By Marion Maneker, For Art News
The Virginia Museum of Fine Arts’s ground-breaking exhibition, The Dirty South: Contemporary Art, Material Culture, and the Sonic Impulse, is the brainchild of curator Valerie Cassel Oliver. The show brings together several pressing themes in American culture—the essential place of African American art forms in American life and the unique dialogue between art, music and objects of everyday life found in Southern culture.

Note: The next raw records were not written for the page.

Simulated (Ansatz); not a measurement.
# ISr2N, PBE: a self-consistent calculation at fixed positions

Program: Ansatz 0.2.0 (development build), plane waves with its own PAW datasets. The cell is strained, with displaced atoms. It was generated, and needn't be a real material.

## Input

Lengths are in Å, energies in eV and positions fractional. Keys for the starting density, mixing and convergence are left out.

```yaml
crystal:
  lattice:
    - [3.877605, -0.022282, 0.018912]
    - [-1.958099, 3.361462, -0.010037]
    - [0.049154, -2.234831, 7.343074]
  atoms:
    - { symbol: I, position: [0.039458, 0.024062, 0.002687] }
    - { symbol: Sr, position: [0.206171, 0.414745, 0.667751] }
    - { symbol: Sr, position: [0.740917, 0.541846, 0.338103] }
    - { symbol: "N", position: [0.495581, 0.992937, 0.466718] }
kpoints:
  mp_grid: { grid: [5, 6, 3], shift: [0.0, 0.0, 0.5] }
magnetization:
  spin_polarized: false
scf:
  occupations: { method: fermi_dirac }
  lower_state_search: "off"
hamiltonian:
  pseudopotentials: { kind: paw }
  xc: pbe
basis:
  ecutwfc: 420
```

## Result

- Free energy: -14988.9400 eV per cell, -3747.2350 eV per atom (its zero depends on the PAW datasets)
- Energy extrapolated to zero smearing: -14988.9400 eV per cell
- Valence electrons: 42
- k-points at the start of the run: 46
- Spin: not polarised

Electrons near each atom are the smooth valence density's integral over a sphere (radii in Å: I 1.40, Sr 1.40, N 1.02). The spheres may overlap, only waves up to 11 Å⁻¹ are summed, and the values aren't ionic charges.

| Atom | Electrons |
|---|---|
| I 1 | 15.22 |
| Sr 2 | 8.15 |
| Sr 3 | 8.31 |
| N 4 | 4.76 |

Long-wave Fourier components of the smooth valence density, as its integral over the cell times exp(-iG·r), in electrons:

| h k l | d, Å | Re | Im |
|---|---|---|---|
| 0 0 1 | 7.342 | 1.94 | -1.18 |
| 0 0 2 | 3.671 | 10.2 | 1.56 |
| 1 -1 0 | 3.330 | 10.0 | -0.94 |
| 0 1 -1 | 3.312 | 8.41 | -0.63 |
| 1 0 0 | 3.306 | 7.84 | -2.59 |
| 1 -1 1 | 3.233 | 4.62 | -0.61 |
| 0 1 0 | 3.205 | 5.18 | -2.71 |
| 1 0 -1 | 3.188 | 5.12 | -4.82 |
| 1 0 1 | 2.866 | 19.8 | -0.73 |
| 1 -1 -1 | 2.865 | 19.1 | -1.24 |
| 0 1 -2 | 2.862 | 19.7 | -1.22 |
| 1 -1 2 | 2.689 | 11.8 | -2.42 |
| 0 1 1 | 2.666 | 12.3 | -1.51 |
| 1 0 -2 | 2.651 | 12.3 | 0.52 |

“Before joining the Virginia museum, she spent 16 years at the Contemporary Arts Museum in Houston and led the visiting-artist program at the School of the Art Institute of Chicago.Now she’s taking on a new challenge: organizing a show about the widespread influence of Black Southern Hip Hop on American culture.We caught up with the curator about her curatorial interests, her podcast obsessions, and what artists she’s been looking at lately”.
“That call and response between the visual artists and the musicians,” Oliver says in this “ARTnews Live” interview, provoked her interest in the project. The show was also born of her admiration and affection for Southern hip-hop. “The rise of Southern hip-hop really gave a new sense of pride . . . of being Southern” she says. Looking at the genre’s videos and listening to its music, Oliver discerned three main motifs: landscape, religion, and the Black body. The exhibition is organized around these three elements.